Plexure data architecture: making magic happen with Azure
One of the big 'aha' moments our customers experience when we start talking to them about the Plexure platform is when they first see our Power BI dashboards correlating consumer activity with POS data. For many marketers it’s a magical moment to see a complete closed loop representation of marketing campaign activity (offers, ads, push messages) combined with the consumer response to that activity (offer impressions, clicks, redemptions), put alongside real POS data, so they can see very clearly the correlation between campaigns, consumer activity and sales figures. It's a view no traditional form of marketing can really offer, and it’s only possible today with the holy trinity of IoT, cloud computing and big data. To provide a peek under the hood of the Plexure platform to see how we take data from mobile devices, process it and then expose it in Power BI dashboards I thought it worth sketching out the flow of data through the platform, highlighting the various Microsoft Azure products we use to make the magic happen.
Dealing with data in real time: Azure Stream Analytics
Starting with the easy stuff first – the offer and ad content is taken straight out of the core part of our content database, along with cross reference data we get during consumer registration on the mobile device.
It starts to get a bit more interesting when you consider how we ingest activity data – activities in Plexure are the numerous interactions consumers have with the app and Plexure content, such as viewing an offer, clicking an advertisement or redeeming an offer. The reason this is more interesting is the sheer volume of data that comes in through this API. We've seen upwards of 7,000 requests per second against our Activity API, where each request is typically a batch of a few, sometimes more specific records of customer interaction with the device. That's a lot of data – at peak times we can accumulate more than 40GB of data per hour from the raw activities coming in through this API.
Getting meaningful information out of this kind of firehose is a well-known big data problem, and one which Microsoft has solved with Azure Stream Analytics. We're working at such large volumes that it's not really practicable to accumulate a bunch of data and then go through it to pick out the bits you want – by the time you’ve finished querying it you've already accumulated more data than you can handle. Instead Stream Analytics allows us to write SQL-like queries which work on frames of data – so specific time intervals within which you want to do some aggregation. You can find out more information about Stream Analytics here - this video is a little old now but it provides a great high level overview.
For the reporting challenge, we use this to output files to blob storage containing only the specific activities we're interested in, and this is done in real-time from Stream Analytics as the activities arrive through our APIs.
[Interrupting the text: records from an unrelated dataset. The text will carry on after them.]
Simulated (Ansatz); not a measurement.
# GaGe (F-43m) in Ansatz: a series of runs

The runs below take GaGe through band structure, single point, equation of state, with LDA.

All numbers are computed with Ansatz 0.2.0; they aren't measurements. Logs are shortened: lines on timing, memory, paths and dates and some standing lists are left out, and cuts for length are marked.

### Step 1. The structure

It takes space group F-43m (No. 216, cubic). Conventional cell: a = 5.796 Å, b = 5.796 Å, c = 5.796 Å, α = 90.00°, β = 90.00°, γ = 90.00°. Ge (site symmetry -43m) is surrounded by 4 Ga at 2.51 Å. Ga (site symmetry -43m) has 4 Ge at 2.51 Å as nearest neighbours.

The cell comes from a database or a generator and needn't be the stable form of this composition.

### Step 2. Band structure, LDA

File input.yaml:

Bringing it all together: Azure Data Factory
The next step is to bring all the data together and prepare it for some processing. Apart from the core data from the platform, and the activity data from Stream Analytics, we also bring in customer-specific POS data (I say customer-specific as its format is usually specific to the POS technology used by our customer). Currently this is brought in through some kind of SFTP service running on an Azure Virtual Machine, however we're reviewing this to see how we can come up with an industrial strength 'data clearing house' common to our product, to make the customer-specific integration easier.
To orchestrate all the data transfer, and to provide a good Ops story for monitoring, we make the most of pipelines in Azure Data Factory. The pipelines are basically operations on data, fed by a source and outputting to a destination – in this case blobs, table, and SQL Azure as sources, and the destination as Azure Data Lake. One great feature of Azure Data Factory worth mentioning is its concept of a data slice – it splits long running data operations up into data slices which means that should the process fail for some reason, individual slices can be re-run to resolve the problem (once the root cause has been found and fixed), meaning the entire process does not need to be re-run. This is a classic problem with any long running ETL process, so having a tidy way of dealing with it is great. For a good overview of Azure Data Factory check out this video:
Storing BIG data: Azure Data Lake
The next stop on the magic data bus is Azure Data Lake. The concept of a 'data lake' has emerged over the last couple of years as a new kind of component for processing big data, and exists to work on large sets of data from different kinds of storage, as opposed to a data warehouse which is predominantly about large sets of data in a carefully structured relational store. Software design luminary Martin Fowler describes the data lake concept here. Microsoft has created Azure Data Lake to realize this concept as a PaaS offering in the cloud, and it is very powerful.
Coming in two parts – Azure Data Lake Store and Azure Data Lake Analytics, it's based on a solid Hadoop foundation and allows developers to use a new unified query language (U-SQL) to bring together data sources of different kinds, at very large scales (we're talking petabytes here), undertake aggregation and composition tasks, and run it all on a robust processing platform. The developer can pick how many nodes upon which to run Data Lake jobs simply by moving a slider, so you can decide to run a long running task on a few nodes, or scale to thousands and run the task in just a few minutes – all without any concern for the underlying infrastructure. As far as big data goes it doesn't get much better than that for a true cloud-hosted 'big data as a service' product. You can find an introduction to Azure Data Lake here.
Check out Plexure CTO David Inggs' presentation at Azure Con for more on how VMob makes use of Azure and big data analytics: https://vimeo.com/141478074
We use Data Lake to bring together the different source data pumped in by Azure Data Factory and prepare it for loading into Azure SQL Data Warehouse.
Keeping customer data safe: Azure SQL Data Warehouse & Azure Resource Manager
One of the reasons we believe Azure SQL Data Warehouse fits so well into our product roadmap is its billing model – you only pay for compute and storage, not for having an instance of a SQL Data Warehouse provisioned – so we believe having a data warehouse per customer is doable. With Azure Resource Manager support for SQL Data Warehouse provisioning it means we can easily integrate setup and configuration management in our DevOps pipeline. Having this per customer means we can continue to support our philosophy of our data belonging to our customer (we don't do any kind of aggregation across customer datasets) – it's physically isolated from other customer data which helps meet our customer compliance requirements.
Having piped in the data from Data Lake, we're now able to optimize schemas and queries in the warehouse, and point reporting tools like Power BI at it, exposing the richness of the data in a familiar reporting interface. This provides our customers' data experts with an excellent surface to draw their own insights from all the many data points we've collected from consumer interaction, engagement and sales data.
And that's the story of connecting millions of data points from mobile devices, combining it with campaign activity, and all the POS data our customer can provide, through to visualization and exposing deep insights to our customer marketers and BI professionals. Now we have all the rails in place we can start layering on more data into the data warehouse, and more supported queries to make those Power BI reports even more magical.